Building (and Explaining) Portfolio Resilience

Building a portfolio to succeed in different return environments is an increasingly important goal of active asset managers—and explaining often-complex strategies is another.

The development of new tools and analysis allows portfolio managers to better analyze the theoretical performance of their strategies across different economic conditions, explains Christopher Thompson, head of intermediary distribution, marketing and product at Columbia Management. This raises important questions for financial advisers, including those working with both defined contribution (DC) and defined benefit (DB) retirement plans, around how much clients need to know about the complex technical details underlying their active managers’ risk calculations.

Investors will always demand some explanation of the actively managed products they purchase, Thompson says, but more and more they seem interested in understanding an investment’s basic role within their portfolio and how it affects long-term goals. Investors want to know what an investment is going to accomplish and what broad factors could derail portfolio potential, he says. Once the obtain this knowledge, investors tend not to seek the deep technical details underlying the investment’s exposure and granular risk considerations.

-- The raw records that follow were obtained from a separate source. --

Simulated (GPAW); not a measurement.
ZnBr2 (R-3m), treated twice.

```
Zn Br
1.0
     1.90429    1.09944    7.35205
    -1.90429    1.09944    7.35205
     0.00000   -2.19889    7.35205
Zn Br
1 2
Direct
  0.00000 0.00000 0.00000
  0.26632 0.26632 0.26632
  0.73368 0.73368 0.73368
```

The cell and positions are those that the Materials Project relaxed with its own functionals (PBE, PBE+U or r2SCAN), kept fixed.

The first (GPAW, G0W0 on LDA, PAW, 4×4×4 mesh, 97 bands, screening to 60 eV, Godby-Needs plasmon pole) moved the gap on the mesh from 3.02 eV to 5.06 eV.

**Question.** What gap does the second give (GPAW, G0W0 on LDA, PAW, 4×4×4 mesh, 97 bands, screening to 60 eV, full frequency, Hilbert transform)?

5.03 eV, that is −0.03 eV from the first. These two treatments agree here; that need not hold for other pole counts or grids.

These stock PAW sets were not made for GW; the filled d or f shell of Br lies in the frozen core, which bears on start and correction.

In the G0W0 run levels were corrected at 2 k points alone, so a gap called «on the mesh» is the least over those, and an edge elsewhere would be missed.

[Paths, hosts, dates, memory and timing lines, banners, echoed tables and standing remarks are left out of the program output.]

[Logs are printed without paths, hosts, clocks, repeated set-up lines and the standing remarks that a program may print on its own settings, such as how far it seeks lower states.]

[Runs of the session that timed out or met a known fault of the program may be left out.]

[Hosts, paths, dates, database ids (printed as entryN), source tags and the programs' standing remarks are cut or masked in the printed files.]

Thompson directed a panel on the evolving subject of how to build and explain resilient portfolios during the final day of the 2014 Money Management Institute (MMI) convention in New York. Panelists were in strong agreement that active management in the next decade should match wider shifts in the investment marketplace away from beat-the-benchmark investing and toward more individualized goal setting and liability-driven investing (LDI). What remains to be seen, panelists said, is what actively managed LDI products will emerge to meet such demand, and to what extent investors will be able to understand and use them.

Even with the education issues, this is favorable for investors, the panel argued, as more advanced tools and analysis should expand the use of portfolios that can perform well across more challenging return scenarios. It also puts a burden on financial advisers to inform clients about what the new strategies are designed to accomplish.

This is especially true for advisers in the retirement savings space, the panel says, where the relatively muted performance of fixed-income investments forces more plan participants and pension funds to look to new places for reliable income streams.

Panelist Jim Celico, managing director of alternative investments at F-Squared Alternative Investments, says newer methods of building resilient portfolios are often hard to explain because they don’t necessarily maintain the same risk profile or asset exposures over time. Instead, to deliver more reliable performance across different economic scenarios, active managers are given leeway to drift across traditional style distinctions, asset classes and market segments, depending on market conditions.

“So you can’t just pull up the Morningstar Style Box and explain one of these strategies,” Celico says. “For us, we’re focusing in large part on providing strategies that can address major downturns, for instance by converting a portfolio to cash under certain conditions. That’s probably not a tool or strategy that most investment consultants are used to having or explaining.”

Part of the goal is to give asset managers better tools to confront “catastrophic downturn” events like the 2008 financial crisis, Celico explains. But a secondary goal is to address deepening correlations and persistent volatility across investment areas that in earlier decades could provide strong diversification for a portfolio, such as emerging markets or commodities. Today it is not enough to achieve global exposure to achieve true diversification and optimize risk-based performance.

“It’s a message that is somewhat at odds with what we’ve been doing in the active management industry for 30 years now,” Celico says. “But we know now that what motivates most clients is that they want to keep their money relatively safe, but they also want it to grow when markets are doing well. That's our task.”